Gabriel Mahia Systems · Power · Strategy

Closing Arc #1: What Institutions Are For

Institutions are the mechanism through which human beings coordinate their behaviour, enforce their agreements, and provide for their collective needs. Everything else about them is secondary to this function.

The Foundational Function

Institutions exist because human beings need to coordinate their behaviour with strangers — people they do not know personally, whose interests are not identical to their own, and whose future behaviour they cannot fully predict — in ways that allow the collective action that individual action cannot produce. The market that allows strangers to exchange goods and services without prior acquaintance. The government that provides the public goods that private actors will not provide because the benefits cannot be restricted to those who pay for them. The professional association that maintains quality standards that individual practitioners could not credibly commit to without institutional certification. The religious institution that provides the community and the moral framework that sustains individual commitment to collective obligations. Each of these institutions performs the foundational coordination function in a specific domain and for a specific population.
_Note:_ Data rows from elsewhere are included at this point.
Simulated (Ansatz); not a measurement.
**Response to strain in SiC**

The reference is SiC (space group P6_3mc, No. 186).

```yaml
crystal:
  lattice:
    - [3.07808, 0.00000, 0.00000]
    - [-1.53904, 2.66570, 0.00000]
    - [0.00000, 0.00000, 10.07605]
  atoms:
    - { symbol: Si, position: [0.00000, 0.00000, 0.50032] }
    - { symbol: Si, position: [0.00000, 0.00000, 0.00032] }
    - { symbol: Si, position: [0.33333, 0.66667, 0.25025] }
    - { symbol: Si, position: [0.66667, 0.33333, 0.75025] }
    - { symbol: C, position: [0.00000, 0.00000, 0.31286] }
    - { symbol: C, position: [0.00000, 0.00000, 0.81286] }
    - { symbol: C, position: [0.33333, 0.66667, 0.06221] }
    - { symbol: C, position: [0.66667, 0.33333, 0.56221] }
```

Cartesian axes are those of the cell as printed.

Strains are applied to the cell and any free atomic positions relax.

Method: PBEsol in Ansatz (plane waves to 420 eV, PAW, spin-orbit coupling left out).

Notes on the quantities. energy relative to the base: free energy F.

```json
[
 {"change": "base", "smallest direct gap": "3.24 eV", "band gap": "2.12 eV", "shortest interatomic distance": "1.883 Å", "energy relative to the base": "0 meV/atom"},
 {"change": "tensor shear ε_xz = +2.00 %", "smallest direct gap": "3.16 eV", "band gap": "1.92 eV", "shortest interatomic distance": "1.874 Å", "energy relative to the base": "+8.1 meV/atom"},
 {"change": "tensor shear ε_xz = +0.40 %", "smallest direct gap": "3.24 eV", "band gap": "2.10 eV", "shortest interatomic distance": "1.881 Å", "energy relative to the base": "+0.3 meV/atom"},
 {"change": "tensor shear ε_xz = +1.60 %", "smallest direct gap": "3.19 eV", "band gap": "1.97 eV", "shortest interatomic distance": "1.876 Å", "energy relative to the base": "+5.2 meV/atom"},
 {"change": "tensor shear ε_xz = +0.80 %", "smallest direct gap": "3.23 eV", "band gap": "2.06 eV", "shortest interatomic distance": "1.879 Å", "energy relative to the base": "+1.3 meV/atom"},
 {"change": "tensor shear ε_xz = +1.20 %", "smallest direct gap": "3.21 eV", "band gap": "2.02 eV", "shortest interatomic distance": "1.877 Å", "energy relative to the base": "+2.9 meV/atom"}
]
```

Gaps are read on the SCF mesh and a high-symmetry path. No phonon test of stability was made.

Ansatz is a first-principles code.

The secondary functions of institutions — the provision of specific services, the enforcement of specific norms, the management of specific resources — are expressions of the foundational coordination function in specific domains. Understanding what institutions are for requires holding the foundational function in view alongside the specific functions: the institution that is performing its secondary functions well but failing its foundational function is not performing well in any sense that matters for the populations it is supposed to serve.

Institutions are for enabling the collective action that individuals cannot achieve alone. Every other function they perform is an application of this foundational purpose. The institution that forgets its foundational purpose — that optimises for its secondary functions, its own perpetuation, or the interests of its most powerful participants — has substituted institutional self-interest for the purpose that justifies the institution's existence.